One Virginia restaurant and wine bar is using Asian pears in sweet and savory ways
For restaurants that depend on seasonal ingredients, cooler months can be a tough time. Nate Sloan, the chef of bloom in Roanoke, Virginia, designs plates around what he can source from Virginia’s Blue Ridge mountains—which, he admits, is slim during November and December. Cue the Asian pear. Sloan says, “Usually a pear is a lot to eat on its own, but we like to pair it raw with something savory, especially in the winter when you’re having homey flavors.” The texture, too, “helps lift a dish and provides acidity and freshness to heartier flavors.” Round like an apple but with the delicate skin and crisp, lightly floral flavor of a pear, this fruit appears in abundance in bloom’s kitchen during the late fall and early winter, gifted by nearby friends as well as sourced from orchards around the Shenandoah Valley.
Subtle and Sippable
For cocktails, Sloan creates a simple syrup with reduced pear concentrate. The subtle fruitiness pairs well with gin and tequila and even in bloom’s seasonal pear sangria.

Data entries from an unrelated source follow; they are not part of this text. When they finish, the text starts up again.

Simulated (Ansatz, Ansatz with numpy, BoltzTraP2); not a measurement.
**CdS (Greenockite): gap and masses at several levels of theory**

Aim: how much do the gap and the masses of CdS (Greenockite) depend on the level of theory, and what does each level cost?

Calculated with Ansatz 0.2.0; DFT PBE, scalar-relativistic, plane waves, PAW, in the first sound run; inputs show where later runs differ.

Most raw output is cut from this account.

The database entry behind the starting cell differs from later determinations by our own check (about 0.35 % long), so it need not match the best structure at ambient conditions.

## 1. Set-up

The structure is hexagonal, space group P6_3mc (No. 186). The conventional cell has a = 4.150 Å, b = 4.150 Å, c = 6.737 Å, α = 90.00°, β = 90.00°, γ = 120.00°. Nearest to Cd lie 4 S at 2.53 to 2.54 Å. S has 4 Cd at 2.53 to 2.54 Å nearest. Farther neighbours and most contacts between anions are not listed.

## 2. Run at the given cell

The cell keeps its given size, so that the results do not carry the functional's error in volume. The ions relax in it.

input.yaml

Asian pear adds juicy, fresh acidity to a savory plate. Sloan loves it with a meaty piece of grilled swordfish, the fruit sliced into teeny matchsticks; small-diced for a relish or salsa garnish; or even shaved into thin slivers with a mandolin. “I like the snap the pear brings to it. It’s almost like a water chestnut as it crunches,” he says.
Often, Sloan uses Asian pear in a rustic dessert, like a crostata or galette that, he says, “preserves the beautiful, fresh element of what an Asian pear is.” But for a recipe that lends itself to both sweet and savory uses, he creates a frosty granita to top raw Old Salt Rappahannock oysters on the half shell (like a sweet-and-sour mignonette) or spoon over custard, letting it melt into a delicate sauce.
Asian Pear-Elderflower Granita
Makes about 3½ cups
3 cups pear juice
3 tablespoons plus 1 teaspoon fresh lemon juice
⅓ cup plus 1 tablespoon 1:1 simple syrup
3 tablespoons plus 1 tablespoon elderflower liqueur or cordial, such as St. Germaine
- In a freezer-proof, wide-bottom container, whisk to combine all ingredients. Total depth of liquid should be roughly ¼ of an inch. Freeze for 30 minutes.
- After 30 minutes, remove container from freezer; liquid should have begun to freeze around edges and top of surface. Scrape mixture with a fork to break up ice and return to freezer. Repeat this process every 30 minutes for 3 to 5 hours. Granita is done when mixture is completely frozen and appears dry and flaky, like finely shaved ice.